Six storyes high, made of 800 tons of steel, the Sector Sub-Assembly tools will work in concert to equip the nine sectors of the vacuum vessel before their transfer to the Tokamak Pit.
"It's far from a simple operation," says Emma Watson, an engineer who works within the Machine Assembly & Installation Section at ITER. "For each of the nine sectors, the complete sub-assembly operation will take five to six months." To optimize the overall schedule for the nine sectors, two identical tools are planned, each one capable of holding a sector on its end while positioning—and aligning—the associated components.
Standing shoulder to shoulder, two Sector Sub-Assembly tools will suspend the vacuum vessel sectors from the top while carefully positioning and installing—via the rotary motion of the ''wings''—the vacuum vessel thermal shielding and two toroidal field coils.
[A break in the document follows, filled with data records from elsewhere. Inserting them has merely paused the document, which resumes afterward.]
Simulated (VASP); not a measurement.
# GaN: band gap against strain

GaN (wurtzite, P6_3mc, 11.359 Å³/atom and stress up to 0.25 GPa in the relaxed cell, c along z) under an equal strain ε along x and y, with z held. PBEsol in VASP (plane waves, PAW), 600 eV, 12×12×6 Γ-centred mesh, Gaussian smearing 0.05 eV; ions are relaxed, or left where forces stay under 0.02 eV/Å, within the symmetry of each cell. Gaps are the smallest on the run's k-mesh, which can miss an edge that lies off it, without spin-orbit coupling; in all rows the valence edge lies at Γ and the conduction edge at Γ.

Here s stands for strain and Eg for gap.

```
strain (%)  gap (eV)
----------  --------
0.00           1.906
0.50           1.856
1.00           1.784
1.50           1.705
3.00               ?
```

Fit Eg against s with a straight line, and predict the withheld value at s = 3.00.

Made from 800 tons of steel, the 22-metre-tall tools will be capable of supporting, aligning, and stabilizing the vacuum vessel sectors and the toroidal field coils independently through a sophisticated array of precision actuators and sensors. "The assembly of the first sector will take the longest time, as assembly procedures based on the results of tests (involving partial component mockups) are honed via the experience gained as the sequences are performed for the first time on real components," says Emma. At different stages in the sub-assembly process, metrology surveys will be used to verify the components' positions. The final sub-assemblies, weighing a maximum of 1,200 tons, will be transferred by two overhead cranes operating in tandem to the Tokamak Pit.